This is why there is still work required to clear out the dead wood on the Supreme Court.

"WASHINGTON - Police cannot search a home without a warrant if one occupant tells them to stay out, even if another invites them in, a fractured U.S. Supreme Court ruled Wednesday.

New Chief Justice John Roberts, writing his first dissent, complained that the ruling will make it harder for police to investigate domestic abuse.

But, writing for the 5-3 majority, Justice David Souter said that a Georgia lawyer had a constitutional right to refuse the search of his home and that evidence of illegal drugs found there should be thrown out. The man's estranged wife had consented to the search."

Roberts is right.

"Souter said the decision was based on "widely shared social expectations" of when a person should enter another's home.

"It is fair to say that a caller standing at the door of shared premises would have no confidence that one occupant's invitation was a sufficiently good reason to enter when a fellow tenant stood there saying, 'stay out,' " he wrote. "Without some very good reason, no sensible person would go inside under those conditions."

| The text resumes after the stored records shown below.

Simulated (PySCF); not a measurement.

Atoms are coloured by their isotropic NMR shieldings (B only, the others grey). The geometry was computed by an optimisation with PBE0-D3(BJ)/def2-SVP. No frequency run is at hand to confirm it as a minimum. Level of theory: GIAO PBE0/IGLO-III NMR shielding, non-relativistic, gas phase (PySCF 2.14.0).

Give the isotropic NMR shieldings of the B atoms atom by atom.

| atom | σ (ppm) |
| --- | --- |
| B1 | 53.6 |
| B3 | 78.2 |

Justices Antonin Scalia and Clarence Thomas joined Roberts in dissenting.

Souter, who derided Roberts' argument on domestic violence as "a red herring," said police could enter a home without a warrant to protect a potential victim from abuse, even if the alleged abuser refused entry. "

Souter is dead wrong. But then he still has his house.

This ruling will make it more difficult for police to conduct Domestic Violence investigations, (No you can't come in) but more over, it may complicate cases such as murder/kidnappings (Jessica Lunsford, anyone?), and in this case a lawyer (officer of the court) using illegal drugs.

HINT: Hey Souter - he's a criminal.

"The case, Georgia v. Randolph, involves Scott and Janet Randolph, an estranged couple who were having a fight at their Americus, Ga., home in July 2001 after Janet Randolph had returned to pick up her belongings. Janet Randolph called the police. While the authorities were at the house, she told them that her husband's cocaine abuse had broken up her family and was causing financial difficulties.
Police asked Scott Randolph, who is a lawyer, if they could search his home. He refused.

They then asked Janet Randolph's permission. She not only consented but led police to an upstairs bedroom, where they found a drinking straw that appeared to have cocaine residue on it.

Police called the district attorney's office, which instructed them to stop the search and get a warrant, which they did. In the second search, they found more evidence of illegal drug use.

After being charged with cocaine possession, Scott Randolph tried to suppress the evidence, saying the initial search violated his Fourth Amendment protection against unreasonable search and seizure.

Evidence found in the second search should be thrown out as well, he argued, because the warrant was based on the first faulty search. The trial court ruled against him, but two Georgia appellate "

Our constitution was never designed to hide the guilty. The police in this case did not use illegal search and seizure, this is absolute judicial misconduct (again) on the part of Souter. Again, the battle to change the court will continue. Let's hope Stephens takes an early retirement.